Issue 4 - March 2011
Crossing The Line
Britain’s new anticorruption statute puts companies on the spot for the actions of anyone working on their behalf. And ignorance of an agent’s bribes is no excuse.

In 2010 the United Kingdom’s Bribery Act went into effect, superseding 19th-century legislation that was widely regarded as no longer fit to tackle overseas corruption. The new legislation, one of the world’s toughest anticorruption laws, makes it a criminal corporate offense to fail to stop bribes from being paid on a company’s behalf. Ian Trumper, senior managing director with FTI Consulting in London, explains what the law, which will start being enforced sometime this year, means both to companies based in the United Kingdom and to foreign firms doing business there.

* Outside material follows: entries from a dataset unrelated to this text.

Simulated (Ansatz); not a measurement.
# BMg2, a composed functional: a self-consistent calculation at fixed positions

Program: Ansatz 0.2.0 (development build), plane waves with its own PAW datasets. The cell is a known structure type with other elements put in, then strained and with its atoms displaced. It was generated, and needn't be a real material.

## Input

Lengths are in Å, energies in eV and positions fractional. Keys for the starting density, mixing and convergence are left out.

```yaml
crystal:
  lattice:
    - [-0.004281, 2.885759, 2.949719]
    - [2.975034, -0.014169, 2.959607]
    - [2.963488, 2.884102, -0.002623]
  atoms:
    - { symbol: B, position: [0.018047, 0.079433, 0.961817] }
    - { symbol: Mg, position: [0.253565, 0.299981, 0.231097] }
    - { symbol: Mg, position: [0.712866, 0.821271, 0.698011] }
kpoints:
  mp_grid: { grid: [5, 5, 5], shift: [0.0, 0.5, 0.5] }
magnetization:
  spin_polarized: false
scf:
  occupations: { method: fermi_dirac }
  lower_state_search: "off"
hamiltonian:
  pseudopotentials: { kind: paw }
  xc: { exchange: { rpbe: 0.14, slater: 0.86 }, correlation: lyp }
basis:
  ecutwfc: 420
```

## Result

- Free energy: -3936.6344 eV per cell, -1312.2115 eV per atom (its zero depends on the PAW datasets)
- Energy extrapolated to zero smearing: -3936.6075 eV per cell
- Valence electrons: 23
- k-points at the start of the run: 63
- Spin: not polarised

What was the impetus for these reforms?
There has been increasing international pressure for the U.K. government to introduce an effective anticorruption measure similar to the Foreign Corrupt Practices Act in the United States. The existing U.K. law had a very poor track record in prosecuting overseas corruption cases and had been criticized for failing to meet its obligations under the Organisation for Economic Co-operation and Development (OECD) Convention on Combating Bribery of Foreign Public Officials. Pressure increased when the U.K. Serious Fraud Office, citing concerns about national security, decided to abandon a major part of a case against BAE Systems concerning alleged corrupt practices in securing contracts with Saudi Arabia.
What are the key goals of the new law?
The primary objective is to create an effective legal framework to combat bribery in both the public and private sectors. The Bribery Act creates four prime offenses: two that cover offering, promising or giving an advantage, and requesting, agreeing to receive or accepting an advantage (Sections 1 and 2); one for bribing a foreign public official (Section 6); and a corporate offense of failing to prevent a bribe from being paid (Section 7).
The first two offenses cover bribes in both the public and private sectors, but a person (or corporation) is guilty only if there was an intention to induce another to do something improper or to reward someone for such an action. These types of bribes already were illegal, but under the new law it will be easier to bring charges. The offense of bribing a foreign public official brings the U.K. law into line with the OECD Convention, which criminalizes bribes intended to influence a public official in obtaining or retaining business. But if the first three offenses merely clarified or modified existing legislation, the fourth is entirely new. Under Section 7, any corporation with a business presence in the United Kingdom can be held criminally liable if any person associated with it, including any of its employees or agents anywhere in the world, is found guilty of giving or receiving a bribe. The only defense will be that the organization had put adequate procedures in place to prevent such bribery.
What does that mean for companies based in the United Kingdom?
You have to look at specific wording within Sections 6 and 7 to understand the new law’s significance. For example, in Section 6 there is no test for improper performance, so if you offer anyone working in a public capacity a financial reward with the intention of influencing that person to obtain or retain business, that is an offense — even if that person does nothing improper.